Buskers’ Ballroom is the second album from London’s acclaimed She’koyokh Klezmer Ensemble. She’koyokh chose to name the album Buskers’ Ballroom to reflect the diversity of venues in which they perform, which range from some of the world’s most prestigious concert venues to the streets of London.
“Street performing is an important part of the life of the band, a way to bond as a group, and share our passion for the music with whoever passes by”, explains violinist Meg Hamilton. This philosophy has inspired the band to take their music to the streets all across the world, from the roof of a bus after performing at the prestigious Duisberg festival in Germany, to the shores of the Isle of Iona, and a hippie market in San Francisco Bay.“We never miss an opportunity to busk in every city we visit”,adds Meg.

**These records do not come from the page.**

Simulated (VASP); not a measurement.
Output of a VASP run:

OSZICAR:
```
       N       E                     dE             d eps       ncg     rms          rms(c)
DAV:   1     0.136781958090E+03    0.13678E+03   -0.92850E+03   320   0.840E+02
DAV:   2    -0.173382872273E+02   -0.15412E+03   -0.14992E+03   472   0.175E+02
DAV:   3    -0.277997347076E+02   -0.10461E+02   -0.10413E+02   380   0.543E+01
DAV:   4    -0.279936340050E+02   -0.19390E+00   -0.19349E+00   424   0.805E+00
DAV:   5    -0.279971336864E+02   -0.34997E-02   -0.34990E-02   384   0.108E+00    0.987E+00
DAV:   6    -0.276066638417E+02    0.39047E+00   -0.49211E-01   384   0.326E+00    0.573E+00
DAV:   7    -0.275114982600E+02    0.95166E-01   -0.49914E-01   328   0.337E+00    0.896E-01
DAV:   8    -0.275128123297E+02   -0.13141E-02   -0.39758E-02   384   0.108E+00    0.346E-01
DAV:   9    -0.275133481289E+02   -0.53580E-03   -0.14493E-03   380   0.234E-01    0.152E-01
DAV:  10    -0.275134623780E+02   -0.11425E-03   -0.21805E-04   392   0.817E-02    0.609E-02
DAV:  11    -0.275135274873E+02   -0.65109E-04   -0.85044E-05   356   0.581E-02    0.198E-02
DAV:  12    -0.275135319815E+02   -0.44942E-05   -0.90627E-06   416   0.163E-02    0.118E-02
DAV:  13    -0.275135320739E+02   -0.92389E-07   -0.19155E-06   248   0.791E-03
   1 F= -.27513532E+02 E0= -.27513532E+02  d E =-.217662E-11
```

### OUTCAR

“Sandanski’s Chicken was our first studio album and we wanted to record all our favourite tunes at the time, which were a mixture of instrumental klezmer and Balkan tunes” says Meg. “For Buskers’ Ballroom we wanted to create something more original. The majority of material is from a klezmer or Jewish source which we’ve adapted to blend with other Eastern European and Balkan styles.”
This approach is perhaps most obviously displayed in Üsküdar, a song which introduces She’koyokh’s new singer, Çigdem Aslan from Istanbul. Meg explains, “this melody is shared by all people in the Balkans, including the Jewish community who took it to New York in the early nineteenth century and called it Terk in America”.
The song features an arrangement inspired by Rebetiko (Greek), Turkish, Arabic, Jewish and Balkan versions of this melody, and is sung in both Greek and Turkish. Buskers’ Ballroom is dedicated to the memory of Jim Markovitch, She’koyokh’s charismatic founder accordionist, who passed away shortly before the recording of the album.
“Jim inspired musicians and audiences by the way he lived every minute of his life to the full, especially through music” says Meg. The band managed to make it the studio to record some of Jim’s favourite tunes a week before he died: ‘Jim’s Favourite’ is a poignant finale to the album and played by Jim so beautifully, it embodies the melancholic, expressive side of klezmer often forgotten these days in its role as a party music.